London Natural History Society The place for wildlife in London

London Natural History Society - The place for wildlife in London


There are some fantastic places for wildlife in the London area. Take a look at these descriptions to see where you can go and what you might see.

Habitats in the London region can be grouped into the following general categories:
  • Chalky soil areas
  • Acid soil areas
  • Ancient Woodland
  • Rivers, Canals and Wetlands
  • Local Nature reserves and open spaces
  • Ruderal habitats
The following notes describe each habitat type in terms of their typical soils and vegetation cover.

‘Natural’ Habitats

These contain the highest percentage of native plants, but introductions and non-natives occur as well, especially near gardens, car parks and other disturbed places. The flora is grouped in communities reflecting the type of soil, degree of shading and hydrological characteristics.

Calcareous soils are present as a band overlying chalk across the southern edge of the circle and still contain good botanical diversity. The reserves owned by the Corporation of the City of London at Farthing Downs, Kenley Common and Riddlesdown (near Croydon) are among the best examples and include an interesting example of grassland restoration from former secondary woodland at Farthing Downs. Other smaller patches of calcareous soils are present near Harefield in the west (e.g. Harefield Pit), and near Hertford in the north. They include open downland, woodland and arable land, each with its typical species, both common and uncommon.

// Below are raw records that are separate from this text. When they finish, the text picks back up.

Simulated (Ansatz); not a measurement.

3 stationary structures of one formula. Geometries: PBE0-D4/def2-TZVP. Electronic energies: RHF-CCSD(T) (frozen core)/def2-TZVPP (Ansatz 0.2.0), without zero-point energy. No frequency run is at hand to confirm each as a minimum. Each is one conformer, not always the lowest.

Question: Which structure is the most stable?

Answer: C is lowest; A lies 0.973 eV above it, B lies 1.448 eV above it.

Acid soils occur over materials such as the Bagshot and Thanet sands, the pebbly Blackheath beds (e.g. Gilbert's Pit), and Claygate beds (e.g. Oakhill Pit). They occur widely across the circle. Relatively ‘natural’ tracts of this type are scattered across the circle in small patches, as in the north of Hampstead Heath (e.g. Sandy Heath), on Barnes and Wimbledon Commons, at Keston in Bromley, the Surrey Commons, and in Epping Forest. Lowland Heaths such as these are an internationally important habitat type, and the best-preserved examples in our study area are those in Surrey. See also the Royal Parks booklet "Acid Grassland".

Ancient Woodland

A few patches of ancient woodland, (defined as areas that have had tree cover since before 1600), still exist in otherwise urban areas, such as Oxleas Wood in the south-east, and Queen’s and Highgate Woods in the north. These are all on acid soils and contain indicator species such as Wild Service Tree and Great Woodrush as well as a good seasoning of introduced plants. Further out, on the western boundary of Middlesex around Ruislip, lies London’s largest tract of ancient oak/hornbeam woodland. Towards the southern edge of our circle are the woods of the steep chalky slopes of the North Downs dominated by Beech, Pedunculate Oak and Yew. Dormice can be found in some of these woods.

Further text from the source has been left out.